Sunday, December 14, 2014

Reno




As another Lame Cherry exclusive in matter anti matter.

The dregs of the Union were a plentiful supply and that is why the South had such success for so very long of a time. It is most interesting to read the assessments of Union officers telling tales, and then to read the realities experienced by Southerners who were the subject of the statements.

For example in the Shenandoah, General Phil Sheridan embarked upon a battle to drive John Mosby from the area in a scorched earth policy against the villanous Confederate citizenry. According to Mosby, Sheridan failed at the plan as the population hated Sheridan and not Mosby, and when Sheridan marched south, Mosby was still operational in strength.

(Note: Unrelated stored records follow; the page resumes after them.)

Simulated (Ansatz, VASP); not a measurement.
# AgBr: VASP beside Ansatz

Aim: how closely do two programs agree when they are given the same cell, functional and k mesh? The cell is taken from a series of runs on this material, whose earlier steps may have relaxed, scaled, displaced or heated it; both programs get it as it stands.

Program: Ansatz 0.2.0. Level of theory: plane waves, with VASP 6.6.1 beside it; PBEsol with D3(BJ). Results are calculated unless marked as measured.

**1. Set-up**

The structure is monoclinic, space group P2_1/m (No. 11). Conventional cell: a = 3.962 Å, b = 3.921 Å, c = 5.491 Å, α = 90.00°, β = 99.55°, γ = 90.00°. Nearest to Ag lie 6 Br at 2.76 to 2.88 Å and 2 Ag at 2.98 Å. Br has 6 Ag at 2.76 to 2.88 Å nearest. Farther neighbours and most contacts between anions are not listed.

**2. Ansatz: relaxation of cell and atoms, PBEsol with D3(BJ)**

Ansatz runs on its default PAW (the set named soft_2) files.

I bring all of this up, as John Mosby mentions the last battle he commanded in, in the Civil War. It was a battle that unfortunately he failed in killing one Yankee, that I would hope Libby Custer would have bought the bullets for, as I certainly would have.

The quote:

"News of the surrender, or, rather, the evacuation, of Richmond came to me one morning in April, 1865, at North Fork, in Loudoun County, where my command had assembled to go on a raid. Just two or three days before that I had defeated Colonel Reno, with the Twelfth Pennsylvania Cavalry, at Hamilton, a few miles from there, which was the last fight in which I commanded. Reno afterward enjoyed some notoriety in connection with the Custer massacre. My purpose was to weaken the armies invading Virginia, by harassing their rear."

Mosby, John Singleton, 1833-1916


General Sheridan was an effective commander. As much as he had the brilliant Boy General in George Custer in his command doing yeoman's work, he had the incompetent George Crook who almost lost the Shenandoah, as Crook could not even rally his men when the Confederates surprised him.
As one can read from the Mosby memoir, that in the Shenandoah was another worthless buffoon in Col. Marcos Reno of Pennsylvania Cavalry. The best thing which could have happened for America was if Mosby had killed this incompetent coward in Reno in April 1865.

I gather and place tidbits of evidence on the Little Big Horn and one of those pieces was the defeat of Col. Reno, who somehow must have attained rank by political appointment and commerce, as he was not that old in 1876 at the Little Big Horn.

Weigh the evidence on this in there was General George Custer, reduced after the war to Lt. Col., after all of the leadership the Boy General gave to America, and one grade below him was this worthless Marcos Reno who was a Major who got whipped by John Mosby.

If John Mosby had simply shot Marcos Reno in 1865, and if the United States Goverment had any sense in warfare, it would have had him in command at the Little Big Horn attacking wing under General Custer, and in that, that mass assassination would never have taken place.

It is always good to know where the sh*t leaks out of at the start of tragedies and Marcos Reno was losing in the Shenandoah under Sheridan just like he lost under Custer in Montana.